EX-5.1 4 d614128dex51.htm EX-5.1 EX-5.1

Exhibit 5.1



September 25, 2018

International Flavors & Fragrances Inc.

521 West 57th Street

New York, New York 10019

Ladies and Gentlemen:

We have acted as special counsel to International Flavors & Fragrances Inc., a New York corporation (the “Company”), in connection with the Company’s offering pursuant to a registration statement on Form S-3 (No. 333-209889), as amended as of its most recent effective date (September 20, 2018), insofar as it relates to the Securities (as defined below) (as determined for purposes of Rule 430B(f)(2) under the Securities Act of 1933, as amended (the “Securities Act”)) (as so amended, including the documents incorporated by reference therein but excluding Exhibit 25.1, the “Registration Statement”) and the prospectus dated August 6, 2018 (the “Base Prospectus”), as supplemented by the prospectus supplement thereto dated September 20, 2018 (the “Prospectus Supplement” and the Base Prospectus as supplemented by the Prospectus Supplement, the “Prospectus”) of €300,000,000 aggregate principal amount of 0.500% Senior Notes due 2021 (the “2021 Notes”) and €800,000,000 aggregate principal amount of 1.800% Senior Notes due 2026 (the “2026 Notes” and, together with the 2021 Notes, the “Securities”). The Securities were issued under an indenture dated as of March 2, 2016 (the “Base Indenture”) between the Company and U.S. Bank National Association, as trustee (the “Trustee”), as supplemented by the fourth supplemental indenture thereto dated as of September 25, 2018 (the “Supplemental Indenture” and, together with the Base Indenture, the “Indenture”) between the Company and the Trustee.

In arriving at the opinion expressed below, we have reviewed the following documents:



the Registration Statement;



the Prospectus;



International Flavors & Fragrances Inc., p. 2



an executed copy of the underwriting agreement dated September 20, 2018 between the Company and the several underwriters named in Schedule I thereto;



an executed copy of each of the Base Indenture and the Supplemental Indenture;



a facsimile copy of the Securities in global form as executed by the Company and authenticated by the Trustee; and



copies of the Company’s Restated Certificate of Incorporation and By-Laws certified by the Secretary of State of the State of New York and the corporate secretary of the Company, respectively.

In addition, we have reviewed the originals or copies certified or otherwise identified to our satisfaction of all such corporate records of the Company and such other documents, and we have made such investigations of law, as we have deemed appropriate as a basis for the opinion expressed below.

In rendering the opinion expressed below, we have assumed the authenticity of all documents submitted to us as originals and the conformity to the originals of all documents submitted to us as copies. In addition, we have assumed and have not verified the accuracy as to factual matters of each document we have reviewed.

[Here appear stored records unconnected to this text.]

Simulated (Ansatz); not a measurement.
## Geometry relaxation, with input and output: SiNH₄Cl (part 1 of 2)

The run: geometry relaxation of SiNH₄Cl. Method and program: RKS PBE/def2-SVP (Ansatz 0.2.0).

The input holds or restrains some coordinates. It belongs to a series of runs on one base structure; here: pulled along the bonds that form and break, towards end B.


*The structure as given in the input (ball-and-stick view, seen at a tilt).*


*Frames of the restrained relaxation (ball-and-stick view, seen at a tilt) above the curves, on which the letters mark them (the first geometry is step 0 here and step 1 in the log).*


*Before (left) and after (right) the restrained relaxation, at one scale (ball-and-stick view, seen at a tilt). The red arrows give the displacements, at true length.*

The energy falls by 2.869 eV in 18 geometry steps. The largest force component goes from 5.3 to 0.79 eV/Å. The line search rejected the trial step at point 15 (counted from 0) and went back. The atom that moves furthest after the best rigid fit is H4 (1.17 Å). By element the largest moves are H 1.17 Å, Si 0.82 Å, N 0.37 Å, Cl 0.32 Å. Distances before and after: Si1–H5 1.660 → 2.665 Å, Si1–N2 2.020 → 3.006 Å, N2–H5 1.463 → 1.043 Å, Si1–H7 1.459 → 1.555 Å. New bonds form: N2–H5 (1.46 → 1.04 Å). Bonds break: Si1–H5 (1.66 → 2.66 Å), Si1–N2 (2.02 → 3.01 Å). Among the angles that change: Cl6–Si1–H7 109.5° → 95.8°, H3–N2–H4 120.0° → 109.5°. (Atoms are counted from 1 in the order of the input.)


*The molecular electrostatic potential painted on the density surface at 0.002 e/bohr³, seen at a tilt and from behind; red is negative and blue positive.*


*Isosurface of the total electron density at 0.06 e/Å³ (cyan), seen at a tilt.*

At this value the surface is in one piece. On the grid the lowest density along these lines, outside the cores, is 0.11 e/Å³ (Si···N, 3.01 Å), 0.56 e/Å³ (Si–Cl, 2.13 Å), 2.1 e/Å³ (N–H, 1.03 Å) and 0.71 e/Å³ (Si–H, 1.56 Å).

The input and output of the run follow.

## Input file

Based on the foregoing, and subject to the further assumptions and qualifications set forth below, it is our opinion that the Securities are the valid, binding and enforceable obligations of the Company, entitled to the benefits of the Indenture.

Insofar as the foregoing opinion relates to the validity, binding effect or enforceability of any agreement or obligation of the Company, (a) we have assumed that the Company and each other party to such agreement or obligation has satisfied those legal requirements that are applicable to it to the extent necessary to make such agreement or obligation enforceable against it (except that no such assumption is made as to the Company regarding matters of the law of the State of New York that in our experience normally would be applicable to general business entities with respect to such agreement or obligation), and (b) such opinion is subject to applicable bankruptcy, insolvency and similar laws affecting creditors’ rights generally and to general principles of equity.

We note that by statute New York provides that a judgment or decree rendered in a currency other than the currency of the United States shall be converted into U.S. dollars at the rate of exchange prevailing on the date of entry of the judgment or decree. There is no corresponding Federal statute and no controlling Federal court decision on this issue. Accordingly, we express no opinion as to whether a Federal court would award a judgment in a currency other than U.S. dollars or, if it did so, whether it would order conversion of the judgment into U.S. dollars.

The foregoing opinion is limited to the law of the State of New York.

International Flavors & Fragrances Inc., p. 3

We hereby consent to the use of our name in the Prospectus Supplement under the heading “Legal Matters” as counsel for the Company that has passed on the validity of the Securities and to the filing of this opinion letter as Exhibit 5.1 to the Company’s Current Report on Form 8-K dated September 25, 2018. In giving such consent, we do not thereby admit that we are within the category of persons whose consent is required under Section 7 of the Securities Act or the rules and regulations of the Securities and Exchange Commission thereunder.

The opinion expressed herein is rendered on and as of the date hereof, and we assume no obligation to advise you or any other person, or to make any investigations as to any legal developments or factual matters arising subsequent to the date hereof that might affect the opinion expressed herein.